Add code for creating, splitting, combining a RackSecret by andrewjstone · Pull Request #429 · oxidecomputer/omicron

andrewjstone · 2021-11-24T19:18:22Z

A new RackSecret type used to implement the "Trust Quorum" functionality of
the rack is provided in this commit. It uses Shamir secret sharing with Feldman
verification. Feldman verification was chosen for simplicity as it doesn't
require creating blinding shares and distributing those along with the actual
shares as with Pederson verification. We can always change this later.
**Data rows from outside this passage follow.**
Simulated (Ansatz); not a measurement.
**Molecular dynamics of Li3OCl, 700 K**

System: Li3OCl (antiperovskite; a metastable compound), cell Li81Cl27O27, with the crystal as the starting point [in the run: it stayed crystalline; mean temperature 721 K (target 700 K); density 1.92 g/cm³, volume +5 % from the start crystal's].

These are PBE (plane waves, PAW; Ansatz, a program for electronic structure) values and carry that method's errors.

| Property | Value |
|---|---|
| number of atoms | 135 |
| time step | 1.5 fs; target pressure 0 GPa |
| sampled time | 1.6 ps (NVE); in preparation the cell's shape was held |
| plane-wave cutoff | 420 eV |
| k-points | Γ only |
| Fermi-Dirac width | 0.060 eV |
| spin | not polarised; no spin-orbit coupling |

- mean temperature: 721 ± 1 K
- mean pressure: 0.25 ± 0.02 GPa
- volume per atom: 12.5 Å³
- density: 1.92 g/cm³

The NIST P-256 curve was chosen somewhat arbitrarily, although it is a popular
curve and works with Shamir secret sharing without any extra mechanisms required
by some other curves.

A very simple versioned protocol will be created to use this functionality over
SPDM channels. The use of a P-256 curve, Feldman verification, and bincode for
serialization will serve as version 1. It's unlikely there will be a need to
change this in the near future. Upgrade can be supported by transitioning to a
later version once all members of the quorum support the latest version of the
code.

A new `RackSecret` type used to implement the "Trust Quorum" functionality of the rack is provided in this commit. It uses Shamir secret sharing with Feldman verification. Feldman verification was chosen for simplicity as it doesn't require creating blinding shares and distributing those along with the actual shares as with Pederson verification. We can always change this later. The NIST P-256 curve was chosen somewhat arbitrarily, although it is a popular curve and works with Shamir secret sharing without any extra mechanisms required by some other curves. A very simple versioned protocol will be created to use this functionality over SPDM channels. The use of a P-256 curve, Feldman verification, and bincode for serialization will serve as version 1. It's unlikely there will be a need to change this in the near future. Upgrade can be supported by transitioning to a later version once all members of the quorum support the latest version of the code.

smklein

Looks like a good start! @flihp , @kc8apf , have we taken a look at the security-critical crates being added as dependencies here (p256, rand, vsss-rs)? Are we happy with them, or should we track that some form of audit will be necessary?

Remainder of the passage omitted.